For stranger to stranger communication, both business and non-business set up a web form. With a challenge if needed.
For friend to friend communication, use email, friends' address in on a white list.
For business to consumer communication, white list is again used.
For spammer to anyone communication, including business lists that refuse to take you off, not on white list so doesn't get in. Bounce response with reason "non on white list"
It's a cultural change though: an email address won't get through unless you are unblocked, but technically easy.
An email comes in from a sender address which isn't on the whitelist, but is (in fact) a friend. What's the handling?
An email comes in from a sender address which isn't on the whitelist, but is not (in fact) a friend. What's the handling?
Do I never hear from the first friend? Or do I get bombarded with "hey, read this email and see if the sender is a friend" a bunch of times?

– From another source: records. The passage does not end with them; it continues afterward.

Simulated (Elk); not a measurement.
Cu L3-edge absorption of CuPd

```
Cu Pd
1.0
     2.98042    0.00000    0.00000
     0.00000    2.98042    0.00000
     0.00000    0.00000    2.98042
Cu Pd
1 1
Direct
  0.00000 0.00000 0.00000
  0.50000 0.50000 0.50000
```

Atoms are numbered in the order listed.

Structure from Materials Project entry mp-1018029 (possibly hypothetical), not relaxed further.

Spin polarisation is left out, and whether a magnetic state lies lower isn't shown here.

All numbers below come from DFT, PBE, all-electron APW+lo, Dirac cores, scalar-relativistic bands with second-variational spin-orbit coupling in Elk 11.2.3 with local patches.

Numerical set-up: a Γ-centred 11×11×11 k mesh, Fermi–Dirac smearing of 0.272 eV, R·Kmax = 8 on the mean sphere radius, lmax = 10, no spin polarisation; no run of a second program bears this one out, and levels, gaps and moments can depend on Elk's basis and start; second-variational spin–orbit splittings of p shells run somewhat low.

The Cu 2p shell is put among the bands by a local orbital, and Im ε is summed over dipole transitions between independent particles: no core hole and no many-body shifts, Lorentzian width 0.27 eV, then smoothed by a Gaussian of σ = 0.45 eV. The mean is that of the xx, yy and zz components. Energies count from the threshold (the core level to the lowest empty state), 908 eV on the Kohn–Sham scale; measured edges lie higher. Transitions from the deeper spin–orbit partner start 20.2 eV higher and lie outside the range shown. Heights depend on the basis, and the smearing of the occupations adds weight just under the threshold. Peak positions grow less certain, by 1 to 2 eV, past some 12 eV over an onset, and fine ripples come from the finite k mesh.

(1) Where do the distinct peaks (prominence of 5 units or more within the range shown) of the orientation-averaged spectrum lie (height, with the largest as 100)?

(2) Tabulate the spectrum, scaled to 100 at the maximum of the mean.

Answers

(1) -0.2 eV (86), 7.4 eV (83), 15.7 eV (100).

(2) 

Joe manages his whitelist through his mail provider's web UI. Many providers already use the address book as a whitelist; the only difference is they default to filtration instead of assuming spam.
Joe's friend's mail gets routed to the spam box. Joe's friend gets a bounce notification that says "To be added to Joe's whitelist, click here (and optionally solve a captcha/enter Joe's dog's name/submit a blood sample/deposit $0.25 worth of bitcoin into Joe's wallet)." Joe's friend clicks here, and Joe's mail provider adds Joe's friend to the whitelist and promotes the email to the inbox.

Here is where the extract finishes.